The California Supreme Court on Monday upheld a state law that compels agricultural employers and their employees’ unions to enter into forced union contracts, overturning an appellate court ruling that the law discriminates against farmers by holding them to different standards.
Gerawan Farming, Inc. challenged the constitutionality of the compulsory arbitration process known as “Mandatory Mediation and Conciliation,” or “MMC”, under the California Agricultural Labor Relations Act. Under MMC, the Agricultural Labor Relations Board may impose a binding “agreement” drafted by a private, third party “mediator” with the power to determine virtually every aspect of a grower’s relationship with its workers. The employees have no right to ratify or reject the “contract” imposed upon them, and would require them to pay union dues or lose their jobs.
In a 7-0 decision, the court rejected the constitutional arguments, concluding “…that the MMC statute neither violates equal protection nor unconstitutionally delegates legislative power.”
Gerawan argued that the United Farm Workers Union forfeited their right to represent the workers when the union abandoned Gerawan’s workers shortly after it was certified by the ALRB in 1992. UFW did not contact Gerawan until 20 years later when it demanded contract negotiations and thereafter invoked the MMC process. The ALRB forced Gerawan into MMC, ruling that the UFW is “certified until decertified [by the workers].” A decertification election was held, but the ballots have never been counted due to the ALRB’s ruling that the election was allegedly marred by employer influence.
The Court of Appeal for the Fifth District in Fresno agreed with Gerawan that the UFW forfeited its right to represent the workers when after abandoning them for two decades.
But the State High Court disagreed with the court of appeal. “In sum, we hold that an employer may not defend against a union’s MMC request by challenging the union’s certification as bargaining representative on the basis of abandonment. The Board did not abuse its discretion when it declined to consider Gerawan’s abandonment argument.”
The decision marks the second, and likely final time, that the California Supreme Court has had the opportunity to review the only law in the nation that imposes binding interest arbitration on private employers and employees. Gerawan said it intends to petition the United States Supreme Court for review.
In a companion case, Tri-Fannuchi v. Agricultural Labor Relations Board, the state Supreme Court considered whether union abandonment is a defense to a make-whole relief remedy. Under the ALRA, make-whole relief is intended in part to compensate employees for employer-caused delays in the collective bargaining process.
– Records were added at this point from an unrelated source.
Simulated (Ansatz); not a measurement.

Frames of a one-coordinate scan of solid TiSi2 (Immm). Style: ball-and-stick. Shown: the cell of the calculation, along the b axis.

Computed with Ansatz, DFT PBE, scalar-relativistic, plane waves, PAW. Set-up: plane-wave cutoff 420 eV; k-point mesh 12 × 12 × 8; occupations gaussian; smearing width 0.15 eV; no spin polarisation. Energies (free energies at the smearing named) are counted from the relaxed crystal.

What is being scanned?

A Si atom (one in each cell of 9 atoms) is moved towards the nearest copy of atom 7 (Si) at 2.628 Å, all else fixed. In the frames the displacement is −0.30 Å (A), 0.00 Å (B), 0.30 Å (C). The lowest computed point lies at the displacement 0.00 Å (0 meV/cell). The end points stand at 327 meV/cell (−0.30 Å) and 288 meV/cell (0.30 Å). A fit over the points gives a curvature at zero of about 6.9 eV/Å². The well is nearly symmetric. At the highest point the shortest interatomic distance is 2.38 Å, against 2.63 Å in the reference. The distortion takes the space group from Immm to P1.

In rejecting the employer’s defense, the court said, “[f]or the reasons set forth in Gerawan Farming, Inc. … we hold that the Court of Appeal correctly rejected Tri-Fanucchi’s assertion of an abandonment defense. As we explain in Gerawan, the ALRA does not permit an employer to “unilaterally declare that it will refuse to engage with the union because it believes the union has abandoned its employees… As to the issue of make-whole relief, we hold that the Court of Appeal did not accord the Board sufficient deference and improperly exercised the Board’s remedial authority. We thus reverse in part the Court of Appeal’s judgment.”